Basics of the Mass Spectrum

The sine qua non for practitioners is, of course, mastery of the language of MS, which takes the form of spectral output. Jim Clark, a retired chemistry teacher in the U.K., has developed an accessible, comprehensive, and useful resource that captures a wealth of experience from his years teaching. His Web site (www.chemguide.co.uk), aimed more at beginning students than advanced ones, serves as a quick refresher for the scientist–practitioner who does not regularly use MS. Many of the examples in the first section of this column are adapted from Clark's work updated with our current appreciation of accurate mass and atmospheric pressure ionization practice. Take from it what you will and apply as needed.

Tools of the Experienced Practitioner

We have seen various software tools used to search for an unambiguous answer to what a spectrum represents. James Little (http://users.chartertn.net/slittle) provides some insight to using the tools and how he approaches problem solving.

Deriving the Unambiguous Answer

Defining the unique qualities of the spectrum gives us a basis for de novo assessments. As comfortable as we can be with the fidelity of isotope prediction, it does not mean we can apply rules to flawlessly derive the only possible unambiguous formula from an acquired ion. Kirsten Hobby (see http://kisotopic.com) worked to develop a software tool (referred to as iFit in MassLynx software, Waters Corp., Milford, Massachusetts) to compare an acquired spectrum with its theoretical equivalent. Hobby's comments from a few years ago on the limits and utility of what he designed to help derive an answer are compared with thoughts from Richard Denny, current architect of MassLynx spectral "fitting" tools.

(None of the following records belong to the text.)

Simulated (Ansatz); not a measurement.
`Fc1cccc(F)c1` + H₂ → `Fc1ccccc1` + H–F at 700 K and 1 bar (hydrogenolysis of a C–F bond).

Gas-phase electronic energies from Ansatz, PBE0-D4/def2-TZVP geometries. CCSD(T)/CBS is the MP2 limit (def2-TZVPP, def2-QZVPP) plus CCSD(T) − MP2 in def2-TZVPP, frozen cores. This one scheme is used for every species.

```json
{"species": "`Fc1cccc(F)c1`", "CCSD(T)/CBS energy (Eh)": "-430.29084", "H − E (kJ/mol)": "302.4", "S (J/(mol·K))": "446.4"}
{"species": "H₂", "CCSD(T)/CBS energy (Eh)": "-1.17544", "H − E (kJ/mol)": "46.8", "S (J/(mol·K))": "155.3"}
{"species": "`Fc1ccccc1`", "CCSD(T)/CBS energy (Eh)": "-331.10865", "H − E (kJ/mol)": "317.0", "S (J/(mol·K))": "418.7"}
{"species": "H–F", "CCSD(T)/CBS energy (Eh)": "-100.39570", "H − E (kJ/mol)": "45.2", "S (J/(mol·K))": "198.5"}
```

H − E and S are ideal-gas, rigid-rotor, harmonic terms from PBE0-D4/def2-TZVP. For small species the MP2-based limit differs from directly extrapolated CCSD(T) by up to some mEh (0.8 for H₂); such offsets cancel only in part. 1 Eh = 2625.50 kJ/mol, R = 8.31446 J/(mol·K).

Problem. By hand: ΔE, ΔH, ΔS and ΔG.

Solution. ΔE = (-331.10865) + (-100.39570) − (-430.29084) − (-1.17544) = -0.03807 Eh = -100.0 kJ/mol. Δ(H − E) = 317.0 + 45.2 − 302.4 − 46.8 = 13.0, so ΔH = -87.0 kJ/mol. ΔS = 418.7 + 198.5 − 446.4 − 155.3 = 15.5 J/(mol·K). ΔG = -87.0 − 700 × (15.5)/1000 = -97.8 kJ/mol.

The Molecular Ion (M+) Peak

The formation of molecular ions: In common applications of electron ionization (EI), a flash-vaporized organic sample passes into the ionization chamber to encounter a stream of 70-eV electrons. These electrons are highly energetic, enough so to snatch an electron from the outer shell of an organic molecule. In so doing, they form a positive ion (radical cation), a molecular ion. When ionization occurs in atmospheric techniques like electrospray ionization (ESI) — albeit by very different mechanisms — this ion is called the pseudomolecular ion (M+H) after forming by adding a proton (rather than extracting an electron). The resulting ion can also be referred to as the parent ion or, in more modern usage, the precursor ion, when the ion is the first step in a fragmentation experiment such as MS-MS.

The molecular ion is often given the symbol M.+. Note the dot beneath the "+," which signifies that somewhere in the ion, a single, unpaired electron remains from what was originally a pair of electrons. (The other half of the electron pair was removed in the ionization process.) Because of the high level of energy imparted in EI, the molecular ions tend to be unstable. Some bonds break, producing additional fragment ions. In an MS spectrum, ions including those fragments are often represented as the centroid of each ion peak. Losing the additional "envelope information" shown in the original profile or continuum peak of the MS ion current to produce the familiar stick-plot representation of a spectrum also saves data storage and enhances address speed.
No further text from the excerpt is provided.